David Moyes has a reputation as a steady-hand-on-the-till kind of coach (even though he hasn't had a positive experience of coaching in England since May 2012). A reliable grafter whose clubs will also graft and through that graft, they will survive.
But is that true? Can he really improve on a struggling side to make them stronger? Let's have a look at the numbers to see what kind of effect David Moyes had on Sunderland when he was appointed in summer 2016.
In 2015/16 under Sam Allardyce, Sunderland survived relegation by the skin of their teeth. They did so scoring 48 goals from 439 shots; that's a conversion rate of 11% which is fairly decent. 28 of their 48 goals were assisted, and they managed to create 321 chances in total (37 of which were classified as "big" chances"). They were decent.
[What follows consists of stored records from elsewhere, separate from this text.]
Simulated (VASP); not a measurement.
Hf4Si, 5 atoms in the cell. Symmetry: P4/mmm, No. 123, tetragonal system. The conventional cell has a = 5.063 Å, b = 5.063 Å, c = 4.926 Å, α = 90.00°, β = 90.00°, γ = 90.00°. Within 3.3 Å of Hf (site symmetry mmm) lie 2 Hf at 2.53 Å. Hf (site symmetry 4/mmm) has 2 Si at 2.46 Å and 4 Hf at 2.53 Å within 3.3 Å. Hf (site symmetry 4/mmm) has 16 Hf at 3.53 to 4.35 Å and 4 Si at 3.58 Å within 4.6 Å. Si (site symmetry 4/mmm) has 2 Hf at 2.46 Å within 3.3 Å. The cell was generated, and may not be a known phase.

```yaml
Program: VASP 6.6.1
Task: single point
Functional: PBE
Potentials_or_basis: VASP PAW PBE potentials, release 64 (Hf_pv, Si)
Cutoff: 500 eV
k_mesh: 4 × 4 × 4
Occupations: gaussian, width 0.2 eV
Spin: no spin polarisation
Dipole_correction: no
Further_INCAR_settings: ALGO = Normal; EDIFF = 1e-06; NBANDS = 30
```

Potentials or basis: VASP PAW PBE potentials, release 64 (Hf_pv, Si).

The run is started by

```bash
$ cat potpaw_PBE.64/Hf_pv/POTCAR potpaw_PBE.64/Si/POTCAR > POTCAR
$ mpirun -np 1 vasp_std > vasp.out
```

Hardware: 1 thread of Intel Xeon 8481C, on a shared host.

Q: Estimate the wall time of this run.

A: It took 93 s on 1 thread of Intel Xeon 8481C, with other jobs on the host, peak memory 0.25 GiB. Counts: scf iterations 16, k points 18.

In 2016/17 under David Moyes, however, the potency dropped right out of Sunderland's play. They scored just 29 goals from 387 chances, a pitiful 7% shot conversion. Only 12 of their goals were assisted, and that from 266 chances created, only 18 of which were big chances. The numbers were down across the board.
But alright, surely defending is where Moyes really shines? Their inability to score is what relegated them, right? Not the defending which was solid and full of lovely graft? Well; in 2015/16 Sunderland attempted 767 tackles, winning 585 of them. They made 571 interceptions and conceded 335 attempts in the box.
Under Moyes, and West Ham fans you may want to look away now, Sunderland attempted just 631 tackles and won 468. They made 545 interceptions and conceded a somewhat terrifying 400 attempts in their box. For all the talk of graft, Moyes couldn't even motivate his Sunderland side to tackle (and Lee Cattermole plays for them!); the Black Cats attempted 136 less than the previous season. 136! It ain't pretty.
Looking at what Moyes did with Sunderland (and he did much the same to Premier League Champions Manchester United in 2013/14, with all the previously mentioned metrics decreasing bar exception of interceptions which did go up) and you wonder how on earth he's going to motivate a listless and disorganised West Ham side into turning their fortunes around?
It doesn't seem possible. Hell, if his quotes are anything to go by he's barely interested in whether or not the Hammers stay up, speaking to the Guardian, he said : "If it works, great. If it doesn’t, then I’ll see the East End of London for seven months, then I’ll go elsewhere."
It's a sad state of affairs, but everything points to West Ham being doomed.